A resolution was passed by the 2015 General Assembly supporting the Black Lives Matter movement.  You may have heard by now, or perhaps you were there.  We want to help engage your congregation in this movement by offering several events this summer through the Joseph Priestley District and CERG.  

August 21st – 23rd  – A Jubilee Workshop will be held at Cedar Lane.  The workshop begins at 6 p.m. on Friday and ends Sunday at 5 p.m. or sooner.
                    Registration fee: $150 includes meals.   
                    Register online at

August 29th –  A Unitarian Universalist Racial & Social Justice Summit:
                         The Journey Toward Wholeness Continues—The Black Lives Matter Movement
                         This event will be held at the UU Church of Arlington, VA from 10 a.m.-3 p.m.
In addition, save the date for the annual racial justice conference that will be held October 24, 2015, at the Unitarian Universalist Church in Cherry Hill, NJ.  This year we will focus on the synergy that is possible when we bring the Legislative Ministries and the Journey Toward Wholeness Communities together.  We are also exploring a special session on Friday, October 23rd on “Rethinking White Privilege.”  So, hold the date and we will send more information later this summer.

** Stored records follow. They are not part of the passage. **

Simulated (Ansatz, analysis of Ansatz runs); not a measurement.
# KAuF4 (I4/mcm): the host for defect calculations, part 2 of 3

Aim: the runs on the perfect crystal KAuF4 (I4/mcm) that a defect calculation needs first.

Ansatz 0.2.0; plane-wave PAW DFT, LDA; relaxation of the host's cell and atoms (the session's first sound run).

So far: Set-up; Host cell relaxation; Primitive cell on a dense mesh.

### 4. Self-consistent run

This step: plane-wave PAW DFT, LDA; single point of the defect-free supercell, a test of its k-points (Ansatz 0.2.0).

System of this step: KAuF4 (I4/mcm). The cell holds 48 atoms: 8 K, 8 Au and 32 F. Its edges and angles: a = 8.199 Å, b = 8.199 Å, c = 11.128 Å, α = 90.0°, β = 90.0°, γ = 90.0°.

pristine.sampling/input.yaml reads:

Support the Black Lives Matter Movement – Action of Immediate Witness
“We must continue to support the Black Lives Matter movement and Black-led racial justice organizations,” the adopted resolution says. “The 2015 General Assembly calls member congregations to action, in order to become closer to a just world community . . .; urges member congregations to engage in intentional learning spaces to organize for racial justice with recognition of the interconnected nature of racism coupled with systems of oppression that impact people based on class, gender identity, sexual orientation, ability, and language . . .; encourages member congregations and all Unitarian Universalists to work towards police reform and prison abolition, which seeks to replace the current prison system with a system that is more just and equitable; and . . . recognizes that the fight for civil rights and equality is as real today as it was decades ago, and urges member congregations to take initiative in collaboration with local and national organizations fighting for racial justice against the harsh racist practices many black people are exposed to.”  (This statement is an excerpt from a UU World article by Kenny Wiley, written 6/29/15. )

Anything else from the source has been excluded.